Dear Garfield++ experts:
I am trying to speed up my simulation by using the OpenMP. In the code below, I built my detector model in Comsol software, then imported the field maps to Garfiled++ and simulated the electron drift using the class AvalancheMicroscopic
.
Some Garfield++ objects were defined as arrays of pointers for each thread. However, The results of multi-threading and single-threading simulations were consistent, but the former was much slower. Race conditions seemed happened between different threads.

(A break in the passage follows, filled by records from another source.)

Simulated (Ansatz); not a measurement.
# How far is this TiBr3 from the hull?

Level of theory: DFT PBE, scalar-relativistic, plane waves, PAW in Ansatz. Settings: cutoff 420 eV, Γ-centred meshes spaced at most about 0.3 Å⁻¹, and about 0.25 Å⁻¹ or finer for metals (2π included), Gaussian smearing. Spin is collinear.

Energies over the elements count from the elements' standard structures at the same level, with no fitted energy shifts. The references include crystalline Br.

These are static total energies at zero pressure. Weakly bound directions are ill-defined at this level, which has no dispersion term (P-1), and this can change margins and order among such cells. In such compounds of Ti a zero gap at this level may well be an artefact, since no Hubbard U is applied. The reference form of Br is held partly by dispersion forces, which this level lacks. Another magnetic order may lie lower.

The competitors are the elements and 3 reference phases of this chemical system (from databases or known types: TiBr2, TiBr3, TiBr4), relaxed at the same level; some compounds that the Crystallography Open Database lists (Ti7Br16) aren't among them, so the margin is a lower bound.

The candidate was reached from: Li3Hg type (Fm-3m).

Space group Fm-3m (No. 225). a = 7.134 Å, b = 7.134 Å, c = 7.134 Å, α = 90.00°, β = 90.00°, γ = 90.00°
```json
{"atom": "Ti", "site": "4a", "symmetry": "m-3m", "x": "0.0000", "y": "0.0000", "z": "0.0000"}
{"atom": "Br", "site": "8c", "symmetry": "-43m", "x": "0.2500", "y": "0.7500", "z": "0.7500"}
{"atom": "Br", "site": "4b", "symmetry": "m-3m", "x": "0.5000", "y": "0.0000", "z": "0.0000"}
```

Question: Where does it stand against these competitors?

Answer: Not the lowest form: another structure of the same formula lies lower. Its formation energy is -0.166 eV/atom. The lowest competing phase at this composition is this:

Is there an issue with either my code or the ComponentComsol
class in Garfield++? And how can I solve the issue?
Here is part of my code:
// Initial ComponentComsol Obj
ComponentComsol* fm = new ComponentComsol();
fm->Initialise(fileMesh.c_str(), fileDielectrics.c_str(), fileField.c_str(), "mm");
fm->SetMagneticField(0.,0.,0.);
if( Debug ) fm->PrintRange();
const unsigned int nMaterials = fm->GetNumberOfMaterials();
for (unsigned int i = 0; i < nMaterials; ++i)
{
const double eps = fm->GetPermittivity(i);
if (eps == 1.)
fm->SetMedium(i, &gas); // for Gas Medium ,eps=1. copper set to 1e10
}
//Set up avalanche and sensor for each thread:
Sensor **sensor=new Sensor*[nThreads];
AvalancheMicroscopic **driftelectron=new AvalancheMicroscopic*[nThreads];
std::vector<TRandom3*> vRnd;
vRnd.resize(nThreads);
for(int iThread=0;iThread<nThreads;++iThread)
{
//Random Engine
vRnd[iThread] = new TRandom3(0);
//Sensor
sensor[iThread]=new Sensor();
sensor[iThread]->AddComponent(fm);
sensor[iThread]->SetArea(-Radius-4, -Radius-4,0,Radius+4,Radius+4,Zmax);
//aval
driftelectron[iThread]=new AvalancheMicroscopic();
driftelectron[iThread]->SetSensor(sensor[iThread]);
driftelectron[iThread]->EnableMagneticField();
driftelectron[iThread]->SetCollisionSteps(100);
}
// Create ROOT file
TFile *file = new TFile("DriftLine_e_MP.root", "RECREATE");
// Creat TTree
TTree *tte = new TTree("tte", "DriftVelocity");
tte->Branch("velocity", &velocity, "velocity/D");
tte->Branch("x0", &x0, "x0/D");
tte->Branch("y0", &y0, "y0/D");
tte->Branch("z0", &z0, "z0/D");
tte->Branch("x1", &x1, "x1/D");
tte->Branch("y1", &y1, "y1/D");
tte->Branch("z1", &z1, "z1/D");
tte->Branch("status", &status, "status/I");
tte->Branch("threadid",&threadid,"threadid/I");
tte->Branch("t1", &t1, "t1/D");
omp_set_num_threads(nThreads);
#pragma omp parallel for
for (int i = 0; i < nEvents; ++i)
{
omp_set_lock(&writelock);
int thread_num = omp_get_thread_num();
if (i % 200 == 0)
std::cout << "----WT" << thread_num << ">: " << i << "/" << nEvents << " || " << std::endl;
omp_unset_lock(&writelock);
int statusmt(0);
double xx0(0.), yy0(0.), zz0(0.), tt0(0.), ee0(0.), velocitymt(0.);
double xx1(0.), yy1(0.), zz1(0.), tt1(0.), ee1(0.);
xx0 = vRnd[thread_num]->Uniform(-15, 15);
// xx0 = rnd.Uniform(-15, 15);
yy0 = 0., zz0 = posZ, tt0 = 0;
driftelectron[thread_num]->DriftElectron(xx0, yy0, zz0, tt0, ee0);
driftelectron[thread_num]->GetElectronEndpoint(0, xx0, yy0, zz0, tt0, ee0, xx1, yy1, zz1, tt1, ee1, statusmt);
if ((tt1 - tt0) != 0)
velocitymt = 1e9 * TMath::Abs(zz0 - zz1) / (tt1 - tt0); // Unit [cm/s]
else
velocitymt = 0;
#pragma omp critical
{
x0 = xx0;
y0 = yy0;
z0 = zz0;
x1 = xx1;
y1 = yy1;
z1 = zz1;
velocity = velocitymt;
status = statusmt;
threadid = thread_num;
t1 = tt1;
tte->Fill();
}
omp_destroy_lock(&writelock);
}
tte->Write();
file->Close();
Lansx.